Jack Abramoff Charged in Cryptocurrency Fraud

Lobbyist could face 10 years in prison for alleged role in touting digital asset that was purportedly superior to Bitcoin.


Lobbyist Jack Abramoff, who served prison time before, and NAC Foundation CEO Marcus Andrade have been charged by the US Securities and Exchange Commission (SEC) and the Justice Department with conducting a fraudulent, unregistered offering of digital asset security AML BitCoin, which they claimed was superior to the original Bitcoin because of its security features.

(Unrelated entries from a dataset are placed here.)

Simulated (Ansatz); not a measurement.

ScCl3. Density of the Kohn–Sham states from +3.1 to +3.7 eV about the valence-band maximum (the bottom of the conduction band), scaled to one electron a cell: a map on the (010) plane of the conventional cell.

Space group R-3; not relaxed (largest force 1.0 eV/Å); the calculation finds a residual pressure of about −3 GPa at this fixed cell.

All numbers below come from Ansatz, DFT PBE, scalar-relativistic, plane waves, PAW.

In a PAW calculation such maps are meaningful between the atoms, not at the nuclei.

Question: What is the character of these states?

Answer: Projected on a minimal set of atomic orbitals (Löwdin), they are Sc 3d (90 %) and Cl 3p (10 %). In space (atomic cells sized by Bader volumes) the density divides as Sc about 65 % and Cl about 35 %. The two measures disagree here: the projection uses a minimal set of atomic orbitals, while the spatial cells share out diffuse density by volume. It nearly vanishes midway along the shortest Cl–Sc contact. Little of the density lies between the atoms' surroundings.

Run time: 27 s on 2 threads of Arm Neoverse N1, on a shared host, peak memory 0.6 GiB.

The SEC alleges that Nevada-based NAC Foundation raised at least $5.6 million from more than 2,400 retail investors by selling tokens that could later be converted to AML BitCoin. According to the SEC’s complaints, NAC and its CEO claimed AML BitCoin was better than Bitcoin because it purportedly had anti-money laundering, anti-terrorism, and theft-resistant technology built into the coin. According to the SEC, none of the claimed security capabilities existed and the development of AML BitCoin and its blockchain was in the very early stages.

“We allege that these defendants repeatedly misled investors into funding non-existent technology, falsely claiming that the technology would make digital asset transactions more secure,” Kristina Littman, chief of the SEC Enforcement Division’s Cyber Unit, said in a statement. “Investors are entitled to truthful information so they can make fully informed investment decisions.”

This isn’t Abramoff’s first time on the wrong end of the law. He served almost four years after pleading guilty in 2006 to conspiracy, fraud, and tax evasion connected to a lobbying scandal. In exchange for aiding his clients, he sought to influence officials with Super Bowl tickets, overseas trips, gifts, and campaign contributions.

In the cryptocurrency incident, the SEC charges that NAC and Andrade falsely claimed that multiple government agencies were negotiating to use AML BitCoin, while Abramoff and Andrade falsely claimed that they were on the verge of advertising AML BitCoin during the Super Bowl in an effort to drum up interest in the offering. The TV commercial they said would be aired during the game portrayed AML Bitcoin as impervious to hacking efforts by the North Korean government and its leader, Kim Jong Un.

According to the SEC’s complaint, Abramoff and Andrade hired a production company, filmed the advertisement, issued false press releases, and arranged and paid to have authors report that the advertisement was rejected by the NFL and NBC for being “too political.” However, in reality, NAC didn’t have the money to pay for the ad, the SEC said.

“In fact, NAC never intended, and had nowhere near enough capital, to run an advertisement during the Super Bowl,” said the SEC’s complaint. “Communications between Andrade and Abramoff confirm that they knew it was false to claim the Super Bowl advertisement had been rejected, and that they intended to create press attention around a fake rejection and conspired to conceal this plan from others.”

Abramoff also allegedly arranged and helped write articles, which were purported to be written by independent authors, rather than disclosing that they were paid promotions of NAC. Some of the articles included false and misleading statements about NAC’s business, the SEC said.

The SEC has charged Abramoff, Andrade, and NAC with violating the antifraud and securities registration provisions of the federal securities laws, and also charged Abramoff with broker/dealer registration violations. The SEC seeks permanent injunctions, disgorgement, and civil penalties, in addition to injunctions prohibiting NAC and Andrade from participating in future securities offerings, and barring Andrade from serving as a public company officer or director.

Abramoff has agreed to a settlement imposing permanent and conduct-based injunctions, officer-and-director, industry, and penny stock bars, disgorgement of the $50,000 in commissions he received, plus prejudgment interest of $5,501.

Meanwhile, the US Attorney’s Office for the Northern District of California has launched parallel criminal actions against Andrade and Abramoff, charging Abramoff with conspiracy to commit wire fraud and lobbying disclosure violations, while charging Andrade with wire fraud.

If convicted, Abramoff faces a maximum sentence of 10 years in prison, and a fine of $500,000 for the charges against him, while Andrade faces a maximum sentence of 40 years, and a fine of $750,000, plus restitution if appropriate, for his alleged violations.